After staring at the stranger for quite some time, he walked up to him and said, "Mister, I want to shake your hand. Until now, I have been called the ugliest man in El Paso, and have accepted that dubious honor gracefully. However, I have been looking at you since you came in and this is a happy moment for me. I'm conferring my title upon you from now on. Any fair-minded judge will back me up. You are unquestionably the ugliest man in El Paso." From that night on, the two men became good friends.

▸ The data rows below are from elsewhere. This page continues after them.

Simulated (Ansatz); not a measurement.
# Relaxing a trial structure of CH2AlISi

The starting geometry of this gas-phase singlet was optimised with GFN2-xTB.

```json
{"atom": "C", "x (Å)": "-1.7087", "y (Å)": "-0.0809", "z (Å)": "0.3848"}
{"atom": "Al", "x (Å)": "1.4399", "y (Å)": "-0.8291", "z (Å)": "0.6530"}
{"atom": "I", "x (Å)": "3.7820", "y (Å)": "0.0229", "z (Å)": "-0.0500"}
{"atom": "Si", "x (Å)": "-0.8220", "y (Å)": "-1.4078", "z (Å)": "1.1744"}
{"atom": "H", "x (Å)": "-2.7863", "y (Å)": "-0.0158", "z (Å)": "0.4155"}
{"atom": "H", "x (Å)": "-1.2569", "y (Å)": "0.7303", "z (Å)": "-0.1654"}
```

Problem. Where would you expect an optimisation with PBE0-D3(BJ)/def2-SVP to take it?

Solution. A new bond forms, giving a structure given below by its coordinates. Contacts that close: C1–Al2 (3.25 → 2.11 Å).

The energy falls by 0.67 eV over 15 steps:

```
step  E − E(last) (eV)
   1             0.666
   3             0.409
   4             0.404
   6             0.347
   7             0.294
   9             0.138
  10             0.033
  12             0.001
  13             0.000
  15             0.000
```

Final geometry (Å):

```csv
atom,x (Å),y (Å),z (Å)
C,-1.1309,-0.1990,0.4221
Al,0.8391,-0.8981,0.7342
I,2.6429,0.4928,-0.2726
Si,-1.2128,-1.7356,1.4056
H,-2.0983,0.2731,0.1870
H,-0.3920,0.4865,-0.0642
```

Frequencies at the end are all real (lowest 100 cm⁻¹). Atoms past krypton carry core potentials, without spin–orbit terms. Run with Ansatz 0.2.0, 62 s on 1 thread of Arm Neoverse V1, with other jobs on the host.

On March 6, 1943, Otis Aultman's life tragically came to an end when he fell from a seven-foot platform into the alleyway by his shop. An El Paso Times article wrote that the "tribute of an aged man for his deceased friend, with whom he had been closely associated for 35 years, left hardly a dry eye in the Martin Chapel," describing the eulogy by engineer E. C. Erdis.

The El Paso Chamber of Commerce bought Aultman's collection of 6,000 negatives after several disappeared from his shop. They remained in storage until the 1960s when prints were made and historians C. L. Sonnichsen and M. G. McKinney identified the photographs. Sets of prints were placed in the Public Library Downtown and UTEP.

El Pasoans undoubtedly have seen Aultman's photographs in books, magazine articles, exhibits, and museums without knowing the man behind the camera referred to in the cutline "courtesy of the Aultman Collection." He took some of the same risks as soldiers did, but when he shot, he used his camera. He recorded the ordinary and the extraordinary, enabling us to take a peek at the past and see history as it was being made. His photographs help us to visualize the rich history of our region 100 years later.